Spotlighting high schoolers…but not in the creepy, Disney way.

The Pitch: Pro Football? Bah, that’s for all you people living in fantasy (football) land. EA Sports is giving NCAA Football a big upgrade this year, so fans of college ball can finally get some of those good physics that Madden fans have had for the past few years.

What It Really Is: In almost every respect, NCAA Football ‘14 is the upgrade that ‘13 wasn’t. First and foremost is the implementation of the “infinity” physics engine that has run Madden so well lately. The fact that this wasn’t included in last year’s game was a lazy omission, but it’s present now, and gives players a shot of realism both on and off the ball. We’re all about gameplay, but the biggest appeal of NCAA over its turducken-loving counterpart is an unrivaled dynasty mode that you can only get from a game where scouting blue chips and building a program trumps your online multiplayer record. Specing coaches, managing talent, coordinating offenses, and winning National Championships are paramount. The only thing that’s missing is the option to send a sports car to the kid who runs a 4.4 40. Ready-Made Press Blurb:NCAA Football makes us long for our college days even more than we already do.”

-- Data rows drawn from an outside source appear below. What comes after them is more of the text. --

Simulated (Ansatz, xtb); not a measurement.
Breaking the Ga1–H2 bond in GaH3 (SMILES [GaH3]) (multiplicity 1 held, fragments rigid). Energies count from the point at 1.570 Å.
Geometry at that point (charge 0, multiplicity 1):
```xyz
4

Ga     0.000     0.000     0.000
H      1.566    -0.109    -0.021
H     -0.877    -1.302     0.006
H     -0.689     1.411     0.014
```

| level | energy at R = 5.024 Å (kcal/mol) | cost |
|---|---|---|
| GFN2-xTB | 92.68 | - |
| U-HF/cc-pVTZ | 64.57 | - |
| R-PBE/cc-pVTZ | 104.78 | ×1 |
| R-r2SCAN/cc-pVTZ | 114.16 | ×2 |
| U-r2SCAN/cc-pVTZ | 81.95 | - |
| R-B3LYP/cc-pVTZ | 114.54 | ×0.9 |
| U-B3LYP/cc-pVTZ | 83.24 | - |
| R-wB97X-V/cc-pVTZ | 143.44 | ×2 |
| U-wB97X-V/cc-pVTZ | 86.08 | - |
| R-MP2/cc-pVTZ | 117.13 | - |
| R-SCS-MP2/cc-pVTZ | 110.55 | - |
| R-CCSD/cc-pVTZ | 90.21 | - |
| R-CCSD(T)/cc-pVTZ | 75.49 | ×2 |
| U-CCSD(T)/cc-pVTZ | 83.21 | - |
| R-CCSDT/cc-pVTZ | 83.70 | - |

Fun Fact: Since NCAA Football ‘14 hits shelves earlier than Madden 25 (next month), alleged-murderer and Florida Gator alum Aaron Hernandez has yet to be wiped entirely from the game, and a Skills achievement will unlock his player card from his Gator days, though you’ll now be rewarded with a playable version of Alex Smith instead. We’re sure Hernandez is heartbroken over this development.

Who It’s For: Just like in real life, you need to make a name for yourself in the NCAA before you can move onto the pros. NCAA Football ‘14 is definitely the game for future coaches and fans with too much time on their hands and too many stats in their head, but it really is one of the best games for wannabe coaches and managers who are looking for authenticity over arcade-style gameplay.